Despite the awareness of the difficulty in analysing hip-hop from a musicological standpoint, Adams, like many musicologists before him, still uses this lens as his primary tool, trying to rearrange and reinterpret the framework so that it can be used. A primary example of this, and the first music-theoretical work (and still arguably the most influential) on hip-hop is Adam Krims’ Rap Music and the Poetics of Identity (2000), who reimagined the music theory as music poetics. However like most analytical works, this focuses on the rapper and lyrics, with the beat as a side thought.
Schloss posits that whilst Krim “has moved the analysis away from specific notes and toward larger gestures, he has retained the rest of these conventions” (Schloss, 2004). The conventions here being that of the conceptual framework of western European art music, or Music Theory, as it is commonly referred to in the west. It is that framing of the analysis of European art music as Music Theory that we find some further issues when using it as a tool of hip-hop analysis.
Music Theory can be seen as a racial ideology in which the views and ideas of white persons are viewed to be more significant than the views or ideas of non-whites - (Ewell in Neely, 2020)

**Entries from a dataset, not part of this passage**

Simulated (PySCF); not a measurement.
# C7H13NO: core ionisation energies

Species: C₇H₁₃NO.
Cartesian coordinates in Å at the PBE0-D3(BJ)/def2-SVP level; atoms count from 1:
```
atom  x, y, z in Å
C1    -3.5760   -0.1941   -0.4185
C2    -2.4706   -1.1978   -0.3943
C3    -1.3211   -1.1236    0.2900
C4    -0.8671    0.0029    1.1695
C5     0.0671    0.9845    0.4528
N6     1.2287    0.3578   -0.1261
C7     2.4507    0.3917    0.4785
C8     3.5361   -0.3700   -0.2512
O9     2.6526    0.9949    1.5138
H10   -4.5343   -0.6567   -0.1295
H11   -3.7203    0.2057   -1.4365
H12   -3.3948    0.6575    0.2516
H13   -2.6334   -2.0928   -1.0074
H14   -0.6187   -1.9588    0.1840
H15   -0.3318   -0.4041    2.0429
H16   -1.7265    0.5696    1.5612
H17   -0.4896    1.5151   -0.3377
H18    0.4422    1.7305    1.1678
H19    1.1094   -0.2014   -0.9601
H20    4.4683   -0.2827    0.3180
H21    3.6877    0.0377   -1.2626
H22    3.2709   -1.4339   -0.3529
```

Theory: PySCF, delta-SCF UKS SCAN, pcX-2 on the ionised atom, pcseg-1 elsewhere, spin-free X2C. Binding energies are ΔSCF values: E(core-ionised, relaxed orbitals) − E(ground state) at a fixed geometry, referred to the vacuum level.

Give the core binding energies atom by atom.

Whilst discussing rap music in a 2019 episode of his podcast, political commentator Ben Shapiro stated
In my view, and in the view of my music theorist father who went to music school, there are three elements to music, there is harmony, there is melody and there is rhythm. Rap only fulfils one of these, the rhythm section. There’s not a lot of melody and there’s not a lot of harmony. And thus, effectively, it is basically spoken rhythm. It’s not actually a form of music. (Daily Wire, 2019)
Although this sweeping and misinformed statement was targeted at the spoken element of hip-hop this is an opinion that is also applied to the instrumental, and points to the wider issue of trying to analyse hip-hop from a musicological perspective. If we look at Shapiro’s emphasis on his “music theorist father who went to music school”, this implies that his father has an authority on all music. This supports Philip Ewell’s argument that there “exists a “white racial frame” in music theory that is structural and institutionalized” (Ewell, 2020). It is in regard to Ewell’s work that we can clearly see that western music theory is not the main lens in which we should be looking at hip-hop, or arguably any music outside white European music of the 18th Century.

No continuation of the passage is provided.